After staying low in the June 2023 quarter, the hump in the September quarter, mainly driven by higher vegetable and foodgrain inflation and an uneven monsoon, has changed the inflation narrative for India for this fiscal, said CRISIL report. Vegetables have 15.5 per cent weight in the food index, highest after cereals and milk and remains the most volatile component and so, the impact of this on food inflation is not a new phenomenon. “The inflation volatility is bad for consumers and farmers, and also distracts policymakers in the short term, forcing frequent and repeated price smoothening measures,” the report stated.
Besides, the report added, such spikes are frequent in India. “The last time it lasted long (in double digits for seven months) was in fiscal 2020 such that the annual average vegetable inflation surged to 21.3 per cent, taking up average food inflation to 6.7 per cent. And back to double digits between March and September 2022, averaging 15 per cent, it said, adding that a repeat of a similar case this fiscal year looks unlikely.

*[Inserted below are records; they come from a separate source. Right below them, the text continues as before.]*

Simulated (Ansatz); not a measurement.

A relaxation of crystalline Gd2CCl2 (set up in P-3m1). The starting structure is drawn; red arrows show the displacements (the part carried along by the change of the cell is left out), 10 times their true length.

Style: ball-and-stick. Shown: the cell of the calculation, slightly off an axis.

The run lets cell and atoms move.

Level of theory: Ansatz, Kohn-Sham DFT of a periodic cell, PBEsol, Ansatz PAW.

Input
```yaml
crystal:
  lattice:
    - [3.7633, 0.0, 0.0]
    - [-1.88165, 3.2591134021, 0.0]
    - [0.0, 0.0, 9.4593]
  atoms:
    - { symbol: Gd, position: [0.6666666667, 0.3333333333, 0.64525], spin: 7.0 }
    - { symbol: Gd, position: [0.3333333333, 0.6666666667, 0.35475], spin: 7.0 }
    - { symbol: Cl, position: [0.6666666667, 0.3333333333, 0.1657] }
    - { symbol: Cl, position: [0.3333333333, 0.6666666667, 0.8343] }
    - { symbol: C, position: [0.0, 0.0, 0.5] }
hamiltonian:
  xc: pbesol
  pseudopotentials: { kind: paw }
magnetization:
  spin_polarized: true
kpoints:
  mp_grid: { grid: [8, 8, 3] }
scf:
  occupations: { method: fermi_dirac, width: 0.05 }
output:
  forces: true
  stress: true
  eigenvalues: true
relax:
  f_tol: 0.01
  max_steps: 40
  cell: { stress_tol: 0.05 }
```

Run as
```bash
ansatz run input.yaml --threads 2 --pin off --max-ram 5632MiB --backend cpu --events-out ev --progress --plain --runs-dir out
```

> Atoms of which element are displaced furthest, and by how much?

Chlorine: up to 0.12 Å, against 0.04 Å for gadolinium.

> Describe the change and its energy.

Besides the weather disturbances and pest attacks leading to losses, post-harvest wastages during storage and transportation further cut the stock available in the market. Unfavourable risk-reward dynamics and price uncertainty also disincentivise vegetable growers.
Data from recent years
Vegetable inflation has trended up in the past four years. CPI vegetables inflation averaged 5.7 per cent during fiscals 2020 to 2023. It averaged 0 per cent during fiscals 2016 to 2019, with interim periods of sharp deflation and steep inflation, mostly led by weather shocks. In comparison, average food inflation rose to 6.2 per cent during fiscals 2020 to 2023 from 2.8 per cent between fiscals 2016 and 2019.
The frequency of vegetable price spikes has also increased. In the past 100 months, CPI vegetable inflation was above its period average of 3.8 per cent in 49 months. It was above 7 per cent in 35 months, above 10 per cent in 30 months and above 20 per cent in 13 months. Volatility in vegetable inflation has increased as well. Measured by standard deviation, volatility in vegetable inflation, which was already high at 11.1 during fiscals 2016 to 2019, rose to 17.3 during fiscals 2020 to 2023. Food inflation volatility during the periods was much lower, at 2.9 and 3.4, respectively.
The pain-points
So, what really are the factors ailing vegetables in India? According to the CRISIL report, high volatility in production and prices and supply-demand mismatches are the main pain-points here.
High volatility in production and prices: In India, both vegetable production and prices have been volatile, the latter exhibiting higher volatility driven by adverse weather events and demand-supply mismatches. The production and prices of vegetables is difficult to predict. “Vegetables are grown throughout the year, are more vulnerable to weather shocks and pest attacks, and have no price signalling mechanism (such as minimum support price) or any assured offtake by the government. The lack of price predictability in such a highly volatile and heavy-weight food component brings a large degree of uncertainty to inflation forecasting and requires detailed probing on the factors that drive it,” it said.
Supply-demand mismatches: While the production has been high, growth has slowed in recent years and falls short of demand. Demand, on the other hand, is surging. In fact, estimates from a Niti Aayog study highlight the large gaps in supply and demand of vegetables. Demand, here, is not equated with consumption under the assumption that consumption would be lower and based on final availability. For instance, for 2016-17, the estimated demand-supply gap was 4.2 million tonne — that is, actual supply was ~2 per cent short of estimated demand. Beyond that, comparing actual supply with demand forecasts as per the report suggests the gap has only widened.
Implications of price volatility in vegetables
Price volatility in vegetables can distract policy in the short term as projections go haywire. Though transient (since vegetables are short-duration crops), the uncertainty on the extent and duration of the spike can bring hawkishness to inflation-targeting monetary policy.
Secondly, since vegetables are essential and high-frequency-purchase items across rural and urban areas, a surge in their prices can distort the household budget; keep inflation expectations high; and dent purchasing power for discretionary items.
Thirdly, uncertainty on prices amid absence of price signaling affects production decisions. Production of vegetables can, as a result, fall prey to a cobweb pattern wherein prices in one cropping season guide sowing decisions in the following season. A drop in prices in one season could therefore result in production shortages in the following season, leading to price spikes and volatility.